Optimized Processing Methods to Produce LLZO based Solid-State Li Metal Batteries

Li-ion batteries are the dominant electrical storage technology for both consumer electronics and electrified transportation. They have become predominant in these roles due to their low weight and high current density compared to other rechargeable battery designs. However, their liquid electrolytes are flammable, therefore the use of a solid electrolyte would provide greater safety. The solid electrolyte Li₇La₃Zr₂O₁₂ (LLZO) has high conductivity of approximately 3x10^-4 S/cm and is chemical stabile against lithium metal which makes it an attractive choice to replace liquid electrolytes. Improvements in LLZO processing and properties are needed for it to be a practical alternative for use in lithium batteries. This thesis addresses several incremental advances to improve sintering and boost the performance of LLZO.

Additions to LLZO to promote grain size refinement and glassy grain boundary additions are investigated to both improve resistance to Li dendrite propagation and increase the critical current density (CCD) of LLZO in Li-stripping experiments. MgO additions to LLZO refine grain size and yield samples with 94.5% of theoretical density with a conductivity of 3.5x10^-4 S/cm at 25 ºC. Glassy borates additions (Li₃BO₃ and Li_2.2C_0.8B_0.2O₃ (LCBO)) promote liquid phase sintering and increase the critical current density by 44.5% and 20% compared to 0 wt% borate LLZO.

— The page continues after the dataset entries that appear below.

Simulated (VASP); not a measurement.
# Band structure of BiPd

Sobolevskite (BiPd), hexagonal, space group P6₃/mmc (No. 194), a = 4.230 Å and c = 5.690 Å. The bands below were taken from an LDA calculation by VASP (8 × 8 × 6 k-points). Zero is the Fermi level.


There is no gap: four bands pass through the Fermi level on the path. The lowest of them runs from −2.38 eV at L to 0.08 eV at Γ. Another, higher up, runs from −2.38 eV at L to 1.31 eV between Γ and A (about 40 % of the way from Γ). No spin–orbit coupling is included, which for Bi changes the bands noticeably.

The challenges of processing LLZO which are addressed in this material are wetting in ambient air, removal of surface contamination and optimization of cell processing by focusing on pressure, temperature, and sintering. Li-LLZO interfaces demonstrate high resistances due to poor wetting of Li to LLZO exposed to ambient air. Multiple approaches to modifying the anode-electrolyte interface are investigated to improve wetting and CCD. Polishing LLZO surfaces improves wetting and CCD but is time consuming. Alloying Li with Sn, Al, and Mg demonstrates low interfacial resistances and improves CCD. Intercalation coatings MoS₂ and graphite applied to LLZO yield low interfacial resistances, promote wetting of Li on LLZO, and improves CCD with graphite being the superior of the two coatings. LCBO interfacial coatings are also considered but decrease conductivity by an order of magnitude and cause almost immediate shorting during cycling.

Acid etching (HCl) LLZO successfully removes surface contaminants, promotes Li-LLZO wetting, lowers interfacial resistance, and increases LLZO atmospheric stability. However, extended etching damages the electrolyte and accelerates dendrite penetration.

Cell pressure during stripping experiments was found to play an important role. By promoting Li creep, deleterious pore formation is decreased and CCD is enhanced. Increasing cell temperature further aids Li creep and increases CCD. A cell pressure of 4.12 MPa at 70 ºC increased CCD by 1612% to 1284 µA/cm², the highest critical current density achieved in these studies.

Perhaps most importantly, a method for rapidly sintering LLZO to high density in short periods was developed. LLZO powder preparation methods needed modification to be compatible with rapid sintering rates (300 ºC/s). It was found necessary to finely mill the LLZO and remove adsorbed gasses prior to sintering to avoid cracking. The rapid heating schedule developed enabled densification of LLZO to 97% theoretical density with a conductivity of 3.6x10^-4 S/cm in only 93 seconds.

The advances that result from this work demonstrate that LLZO is a realistic alternative for use in lithium batteries. However, similar studies are needed on the cathode side to yield commercially viable batteries.